Thursday, April 20, 2017

Generating and Parsing Markup in Python [1]

The first thing that I'm going to do in building out the markup module's class-structure is to figure out where all of the various members of those classes originate, and at what point they are concrete. One of my priorities, as mentioned before, is to try and keep as much similarity between the classes and their members in the markup module and the equivalent DOM objects in typical JavaScript implementations on the client side.

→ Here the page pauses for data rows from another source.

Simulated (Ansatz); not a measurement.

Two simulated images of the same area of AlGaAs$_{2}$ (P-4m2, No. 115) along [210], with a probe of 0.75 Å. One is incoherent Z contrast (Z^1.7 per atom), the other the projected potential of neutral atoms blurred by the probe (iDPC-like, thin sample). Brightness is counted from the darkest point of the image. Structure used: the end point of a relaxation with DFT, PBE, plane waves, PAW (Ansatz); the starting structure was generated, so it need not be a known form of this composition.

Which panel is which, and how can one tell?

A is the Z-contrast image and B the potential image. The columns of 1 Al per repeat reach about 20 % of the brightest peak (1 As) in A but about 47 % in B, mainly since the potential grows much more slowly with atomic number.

Conforming to DOM Conventions

I can't really meet that goal, conforming to the interfaces of DOM elements (tags, text-nodes, comments and CDATA sections) until I know what members they expose in a browser context. What I did, then, to determine that was write a chunk of JavaScript living in a bare-bones HTML page (download below) that iterates over the list of properties and methods listed on the w3schools.com site, checked an instance of each node-type (except CDATA sections, more on that in a bit) for each property- and method-member that might be available, and reported what came back in that check-process. If a given element did not report that it had the member, then the equivalent class-member in the markup module could be skipped. If the check returned an expected type, like a function for a method, that member should be kept. Anything else that came back will require some additional discovery.

I'd originally included CDATA sections in my collection of objects to examine, but the browser that I ran the page against (Chromium) wouldn't actually allow the creation of a CDATA section, even though it has a document.createCDATASection method. Creation of CDATA sections is not supported for HTML documents according to the error-message I got back. The closest to an actual CDATA that I could get was a comment that contained all of the CDATA's original content, plus the [CDATA[ start and ]] end text. As a result, I don't really know what a CDATA's members look like without doing more digging around. For the time being, I'm willing to leave that be, though — the Comment, Tag and Text classes will likely suffice for my needs for the time being.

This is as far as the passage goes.